10 December 2022

Former Archbishop unfit to remain in Holy Orders

Former Archbishop of Perth Roger Herft failed to report sexual abuse against children Picture: iStock

By Mark Brolly 

23 December 2021

A FORMER Archbishop’s failure to follow then-existing child sexual abuse reporting protocols while Bishop of Newcastle was “very serious”, according to the Anglican Church’s Episcopal Standards Board. 

The board found former Archbishop of Perth Roger Herft was unfit to remain in Holy Orders, in a ruling released in mid-December. 

The board’s report in part relied on findings from the Royal Commission into Institutional Responses to Child Sexual Abuse. 

Its determination means Mr Herft, 73, is no longer recognised as an ordained member of the Church. The board determined that he be deposed from the exercise of Holy Orders under the 2017 Episcopal Standards Canon of the Anglican Church of Australia. The ruling was made public five days later. 

The finding follows a reference relating to Mr Herft’s response to allegations of child sexual abuse by clergy while he was Bishop of Newcastle from 1993-2005, to the board in 2020 by the Episcopal Standards Commission. 

The board found that allegations relayed to Mr Herft while he was Bishop of Newcastle related to serious criminal conduct.  

It said the failure to report to police complaints entrusted to someone in a position of authority relating to conduct of that kind was of “utmost seriousness”. 

The board said a bishop in Holy Orders was, and must be, held to a high standard of behaviour consistent with the expectations of the Church implicit in a bishop’s consecration. 

The finding came after a hearing in September 2021, which Mr Herft did not attend. 

In its determination the board said it unsuccessfully invited Mr Herft to participate on numerous occasions. 

In its judgement the board said did not have evidence before it of mitigating factors, because Mr Herft refused to participate in the board’s processes. 

“Despite the absence of evidence going to mitigation, the board accepts that it is likely that during his time as clergy, the respondent made positive and valuable contributions to the life of the Church and to society generally. Nonetheless, there will be conduct that no amount of otherwise good conduct can mitigate,” it said in its determination. 

In a statement about the judgement, Australia’s Anglican Primate, Archbishop Geoff Smith of Adelaide, said the commission had found Mr Herft had failed to deal appropriately with some allegations of child sexual abuse while he was Bishop of Newcastle. 

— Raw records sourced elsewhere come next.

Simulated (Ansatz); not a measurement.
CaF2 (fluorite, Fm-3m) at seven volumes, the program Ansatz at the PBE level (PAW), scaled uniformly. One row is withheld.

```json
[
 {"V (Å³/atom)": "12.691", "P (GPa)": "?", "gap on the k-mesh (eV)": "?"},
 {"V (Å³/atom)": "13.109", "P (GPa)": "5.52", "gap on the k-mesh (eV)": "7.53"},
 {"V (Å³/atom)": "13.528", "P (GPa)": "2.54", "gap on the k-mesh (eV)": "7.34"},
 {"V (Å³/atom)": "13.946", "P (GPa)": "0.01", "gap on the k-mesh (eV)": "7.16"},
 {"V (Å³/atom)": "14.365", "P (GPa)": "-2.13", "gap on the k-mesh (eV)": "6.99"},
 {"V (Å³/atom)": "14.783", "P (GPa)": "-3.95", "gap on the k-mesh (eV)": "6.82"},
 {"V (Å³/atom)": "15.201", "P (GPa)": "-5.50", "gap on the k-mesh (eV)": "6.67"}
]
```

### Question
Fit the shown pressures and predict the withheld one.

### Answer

Mr Smith said there was no suggestion, and had been no allegation, that Mr Herft himself personally participated in such behaviour. 

“Anglicans were shocked and dismayed at the unfolding in the Royal Commission of the scope of our failure to tackle child sexual abuse within the Church and the depth of survivors’ pain and suffering,” Mr Smith said. 

“We are deeply ashamed of the many ways in which we let down survivors, both in the way we have acted and the way we failed to act. 

“The Anglican Church of Australia is committed to the safety of children and vulnerable people in its care and to ensuring that information concerning possible abuse is taken seriously and dealt with appropriately.” 

Perth’s Archbishop Kay Goldsworthy said the Board’s determination was “a strong indication of how seriously the Church takes the issue of child sexual abuse and of our commitment to repentance and renewal”. 

“The Diocese of Perth expresses its deep sorrow and laments the harm caused to children who suffered abuse and whose allegations were not believed or acted upon,” she said. 

“At this time, those of whom we are most aware are survivors of child sexual abuse, wherever it has taken place, and of the ongoing commitment that we in the Diocese of Perth have to ensuring that the Church is a welcoming and safe community. 

“The Diocese of Perth is committed to living out its responsibilities for safe ministry and responding to allegations of abuse.” 

Archbishop Goldsworthy, who was consecrated as bishop in 2008 by then Archbishop Herft, concluded her statement with a Prayer for Survivors of Abuse in the Church. 

The Episcopal Standards Board comprises members elected by General Synod. Members who considered Mr Herft’s matter were Deputy President Peter Dunning QC, a former Queensland Solicitor-General, Bishop Ian Coutts of Bunbury, former Bishop of North Queensland William Ray, former Bush Church Aid Society missionary Vivien Bleby of Adelaide, and Sydney Anglican and barrister Michelle England.  

Mr Herft was Archbishop of Perth from 2005-17. Born in Sri Lanka, he had also previously served as bishop of the New Zealand diocese of Waikato from 1986-93.